Guest Post by Jack Nuckols

In my family, John Sterling is not just a broadcaster, but a verb. Whenever a Nuckols has been led to believe something wonderful and glorious, only to be told it isn’t true at the very last second, they have been ‘Sterlinged’. 

A teacher promises that you’re going to watch a movie in class only to change her mind at the last minute and lecture? You’ve been Sterlinged. A person volunteers to cover your shift only to text you that morning because they can’t make it? Sterlinged. An Alex Rodriguez flyball gets cranked into deep left center only to…well you get the point. 

The Yankees iconic radio announcer John Sterling is set to announce his retirement this Friday, and I am shattered by the news. Sterling has called games for my Yankees since 1989, well before I was born. 

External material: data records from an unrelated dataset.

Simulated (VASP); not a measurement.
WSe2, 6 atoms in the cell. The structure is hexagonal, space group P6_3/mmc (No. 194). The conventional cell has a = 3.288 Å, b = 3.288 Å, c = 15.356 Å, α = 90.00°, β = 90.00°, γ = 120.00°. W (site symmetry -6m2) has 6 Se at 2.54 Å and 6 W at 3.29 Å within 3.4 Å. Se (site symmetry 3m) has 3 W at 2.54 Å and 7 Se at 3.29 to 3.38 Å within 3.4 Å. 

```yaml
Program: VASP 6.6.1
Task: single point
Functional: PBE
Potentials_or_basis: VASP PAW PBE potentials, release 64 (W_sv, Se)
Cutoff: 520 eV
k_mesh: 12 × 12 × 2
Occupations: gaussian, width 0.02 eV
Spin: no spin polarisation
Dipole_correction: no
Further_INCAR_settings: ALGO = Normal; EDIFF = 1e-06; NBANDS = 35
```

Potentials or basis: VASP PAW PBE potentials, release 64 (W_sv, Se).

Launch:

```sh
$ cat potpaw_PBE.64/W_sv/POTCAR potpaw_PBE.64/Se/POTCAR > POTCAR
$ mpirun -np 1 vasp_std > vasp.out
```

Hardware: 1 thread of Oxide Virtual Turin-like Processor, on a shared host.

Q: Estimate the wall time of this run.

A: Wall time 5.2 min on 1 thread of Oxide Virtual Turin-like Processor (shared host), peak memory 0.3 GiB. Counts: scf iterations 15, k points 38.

My dad’s friend once said of Sterling, “His voice, it’s like butter”—and so it is. Even in 2024, he sounds like he’s talking into an old microphone straight from the Polo Grounds. Radio announcing for baseball is much different than it is for other sports, as there is an immense amount of down time, and because of that requires a perfect balance of play by play, analysis, small talk and silence. John and Suzyn had that down to a tee. The conversation was always light, fun, engaging, and peaceful. In all, Sterling recorded a legendary 5,631 baseball games at an elite level. 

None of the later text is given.